Not every payments workload can send data to an API. For data residency, PCI scope and confidential client material, the right model is one that runs on your own infrastructure. Open weights, Ollama, on-prem — and the same gateway that routes the edge and frontier tiers keeps it portable.
The edge-default strategy assumes you can send a request to a model somewhere. Sometimes you cannot. Data residency rules, PCI scope and confidential client data can all make “send it to an API” a non-starter — regardless of how good the API model is.
Local & on-prem models are the answer to that constraint. You run open-weight models on infrastructure you control — in your own cloud tenancy, a private data centre, or on a regulated client’s estate. The data never leaves the boundary. The model is smaller than a frontier API, but for the right workload that trade is exactly correct — and the same model gateway makes it a routing choice, not a separate build.
Open-weight models — Llama, Mistral, Gemma-family and others — are downloaded and served locally. A runtime such as Ollama makes that a one-command affair for development; production serving uses the same open weights behind a hardened endpoint.
// Local serving — the model runs inside your boundary $ ollama pull llama3.1 $ ollama run llama3.1 agent → model gateway → local endpoint (Ollama / on-prem) data never leaves the boundary // same gateway, same agent code — only the route changes. // residency & PCI policy decide when this route is used.
When law or contract requires data to stay in-country or in-tenancy, a local model is the only compliant option — capability is secondary.
Sending cardholder or sensitive payment data to an external API drags it into scope and risk. Keeping inference local keeps the boundary clean.
Diligence and advisory work touches material that simply cannot go to a third-party endpoint. On-prem is the control that lets the work happen at all.
Banks and regulated operators often run environments with no egress to public APIs. The model has to come to the data.

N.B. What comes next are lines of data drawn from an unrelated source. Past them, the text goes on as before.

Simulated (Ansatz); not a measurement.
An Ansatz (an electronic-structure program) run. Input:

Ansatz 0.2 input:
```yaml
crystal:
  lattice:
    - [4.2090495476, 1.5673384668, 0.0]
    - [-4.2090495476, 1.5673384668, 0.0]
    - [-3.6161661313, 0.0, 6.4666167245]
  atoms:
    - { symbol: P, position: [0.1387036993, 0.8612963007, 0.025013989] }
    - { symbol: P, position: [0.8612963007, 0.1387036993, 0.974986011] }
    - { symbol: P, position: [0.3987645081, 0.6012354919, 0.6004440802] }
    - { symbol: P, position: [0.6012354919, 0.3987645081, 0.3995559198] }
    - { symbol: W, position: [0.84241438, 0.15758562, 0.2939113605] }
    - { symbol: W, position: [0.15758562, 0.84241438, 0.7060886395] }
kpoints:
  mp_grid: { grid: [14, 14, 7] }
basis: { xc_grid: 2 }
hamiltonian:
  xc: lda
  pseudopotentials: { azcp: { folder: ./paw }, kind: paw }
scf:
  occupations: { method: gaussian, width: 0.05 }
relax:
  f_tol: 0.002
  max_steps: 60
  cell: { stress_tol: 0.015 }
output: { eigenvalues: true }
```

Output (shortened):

| Dimension | Local / on-prem | Frontier API |
|---|---|---|
| Data boundary | Stays inside your control | Leaves to the provider |
| Raw capability | Smaller open-weight models | Largest frontier models |
| Ops burden | You run the GPUs & the serving | Provider runs it |
| Cost shape | Capex / fixed infra | Per-token, elastic |
| Best for | Residency, PCI, confidential data | Deep reasoning, no residency limit |
Local models are not a separate system — they are one more route behind the same model gateway that serves the edge and frontier tiers. The agent code does not change; a residency-or-PCI policy decides when the local route is used. This is the portability principle of the 2nth-ai/agent-platform control plane made concrete: open weights running on-prem through to frontier APIs, never locked to one vendor, all behind one seam with one audit trail.
Self-hosting solves residency, but it introduces its own failure modes — and it does not change who is accountable. Watch these:
An open-weight model on-prem will not match a frontier API on nuanced regulatory reasoning. Do not let a residency requirement push a hard reasoning task onto a model too small for it — rescope the task instead.
A local endpoint is your attack surface, your patching and your access control. Residency compliance does not survive a badly-run GPU box.
Running on-prem helps with residency, but PCI scope still depends on how the boundary is built and audited. Confirm it with a human, do not assume it.
A local model signs off nothing, interprets no regulation and moves no money. The infrastructure changes; the human-in-the-loop rule does not.
Go local when a hard constraint — residency law, PCI scope, an air-gapped estate, or genuinely confidential client data — makes sending data to any API unacceptable. In that case the constraint, not the capability, picks the model, and on-prem open weights are the only correct answer.
Stay on the API tiers when no such constraint applies and the task needs reasoning depth: there, paying for a frontier model beats nursing a self-hosted box. The discipline is to decide by constraint first and capability second — and because everything routes through the gateway, you can change your mind without changing the agent.